We (Puja Singh of Heifer Nepal staff, photographer Geoff Oliver Bugbee and me, Donna Stokes of World Ark) started out the day in Surkhet, Nepal at 6:30 a.m., imagining the headlines that might result from today’s task. It was an uphill climb of nearly 5,000 feet, on steep and arguably treacherous footpaths Nepalis take daily, to one of the most remote soon-to-be Heifer goat projects in the forest near Surkhet in the western region of Nepal.
“World Ark team meets tiger” was our frontrunner imagined headline, as Heifer Nepal staff in this region reported seeing wild tigers not that long ago. Yet as we began to climb what Puja lovingly dubbed “goat mountain,” a different theme emerged.
In Nepal in mid-April, scores of expeditions are arriving in Kathmandu to begin their Mount Everest summit attempts during the short season, many for no other reason than the infamous one—”because it is there.” But our group of Heifer Nepal and Heifer International headquarters staff was climbing because “they were there,” they being the women and men in need who live at the top and will soon begin training for Heifer’s goat value-chain project.

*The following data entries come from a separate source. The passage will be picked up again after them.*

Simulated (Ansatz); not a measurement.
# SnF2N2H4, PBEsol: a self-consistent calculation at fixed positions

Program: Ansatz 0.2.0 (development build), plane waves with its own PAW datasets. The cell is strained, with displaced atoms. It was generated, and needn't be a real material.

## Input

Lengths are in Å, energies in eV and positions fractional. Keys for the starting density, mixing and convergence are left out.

The first lesson: Goat mountain was very nearly more than this treadmill- and Zumba-trained American could handle. In the more than three hours it took us to climb up to talk with the villagers (not to mention the two hours back down at the end of the day), the women here would have made the whole round trip to fetch water. And they do it twice a day, in the morning starting at 4:30 a.m. using flashlights to see the rocky path, and also every evening to haul water for their animals and families.